Stephen G. Cecchetti and Kermit L. Schoenholtz write,
Imagine the following simple approach (like that of Acharya et al). Let the capital structure of a bank’s long-term liabilities be clearly stated and then honored if and when necessary. That is, think of the bank as having a hierarchy of long-term debt ranging from the most senior (call it tranche A) to the most subordinated (tranche Z for zombie!). Whenever a bank’s capital position is deficient – say, because the market value of its equity sinks below a threshold ratio to its book assets – the resolution authority automatically makes some of the debt into new equity, starting with the Z tranche and then climbing up the alphabet until there is sufficient capital to return the bank above the regulatory minimum. Provided that there is sufficient long-term debt to absorb the losses, the concern remains a going one. (The resolution authority could still replace management and shut down risky activities in an effort to prevent a serial failure.)
Pointer from Mark Thoma. This is an alternative to the idea of divesting the firm’s assets according to a “living will.” The authors write,
But let’s not overstate the attractiveness or simplicity of the phoenix plan. No scheme can eliminate policy discretion, as crises often lead governments to change the rules on the fly (think of the 2008 TARP legislation that followed the failure of Lehman).

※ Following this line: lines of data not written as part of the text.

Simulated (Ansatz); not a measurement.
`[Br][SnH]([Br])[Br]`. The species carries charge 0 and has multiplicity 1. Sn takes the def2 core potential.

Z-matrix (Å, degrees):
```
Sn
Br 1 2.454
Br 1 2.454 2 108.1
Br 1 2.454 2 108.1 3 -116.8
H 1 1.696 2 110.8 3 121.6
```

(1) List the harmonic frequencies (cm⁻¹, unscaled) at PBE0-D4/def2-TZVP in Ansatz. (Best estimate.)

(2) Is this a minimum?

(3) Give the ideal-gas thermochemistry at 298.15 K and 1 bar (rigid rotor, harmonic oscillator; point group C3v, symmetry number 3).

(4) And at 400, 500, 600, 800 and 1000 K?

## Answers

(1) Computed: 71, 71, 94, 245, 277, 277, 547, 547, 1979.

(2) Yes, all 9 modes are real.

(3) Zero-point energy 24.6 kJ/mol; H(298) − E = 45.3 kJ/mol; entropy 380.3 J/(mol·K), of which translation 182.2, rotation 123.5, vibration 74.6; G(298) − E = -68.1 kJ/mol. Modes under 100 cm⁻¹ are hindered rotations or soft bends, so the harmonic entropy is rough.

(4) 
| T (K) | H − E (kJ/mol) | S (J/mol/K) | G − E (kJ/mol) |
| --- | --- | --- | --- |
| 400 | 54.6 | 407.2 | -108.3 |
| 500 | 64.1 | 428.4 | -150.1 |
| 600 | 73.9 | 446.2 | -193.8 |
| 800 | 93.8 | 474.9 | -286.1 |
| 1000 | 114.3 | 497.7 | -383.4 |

The way I read this, we really cannot get back to the rule of law if we have too-big-to-fail banks. That is what I will be arguing in two weeks. These institutions will be given special treatment, particularly in a crisis. In 2008, AIG was eviscerated in order to provide a liquidity injection to Goldman Sachs, Deutsche Bank, and others. Does anyone think that the decisions would have come out the same if the Treasury Secretary had been a proud alumnus of AIG rather than of Goldman Sachs?
Some of my other thoughts for the panel.
1. Suppose that we were to limit any financial institution to $250 billion in liabilities that are not backed by capital. Currently, the largest banks in this country seem to have over $1 trillion in liabilities.
2. What can you not do with a $250 billion portfolio? What would such a bank be precluded from doing, other than buying another huge bank?
3. I think it is pretty hard to know for certain the extent of economies of scale and scope in banking. However, my intuition is that the big banks did not get where they are today through natural market competition. In other industries, dominant firms are characterized by focused excellence. Intel is very good at designing and manufacturing chips. Walmart is very good at logistics. What is JP Morgan Chase very good at? Citigroup?
Another characteristic of dominant firms in competitive markets is that they grow by doing more of what they are good at. In contrast, banks grow primarily through mergers and acquisitions.
4. How much does too-big-to-fail matter? Well, try to imagine what the computer industry would look like if the government had designated the dominant firms as of 1970 as too big to fail. We would still have Wang and DEC, but I doubt that we would have Apple or Microsoft.
5. If we imagine banks without TBTF, then it is likely that at times in the past the stock prices of some of the large banks would have been very low, which would have halted their growth through acquisitions and perhaps forced management to divest poorly-managed business lines in order to appease shareholders.
We cannot have large banks without TBTF. We cannot have TBTF without an unfair playing field and mockery of the rule of law. So we should break up large banks.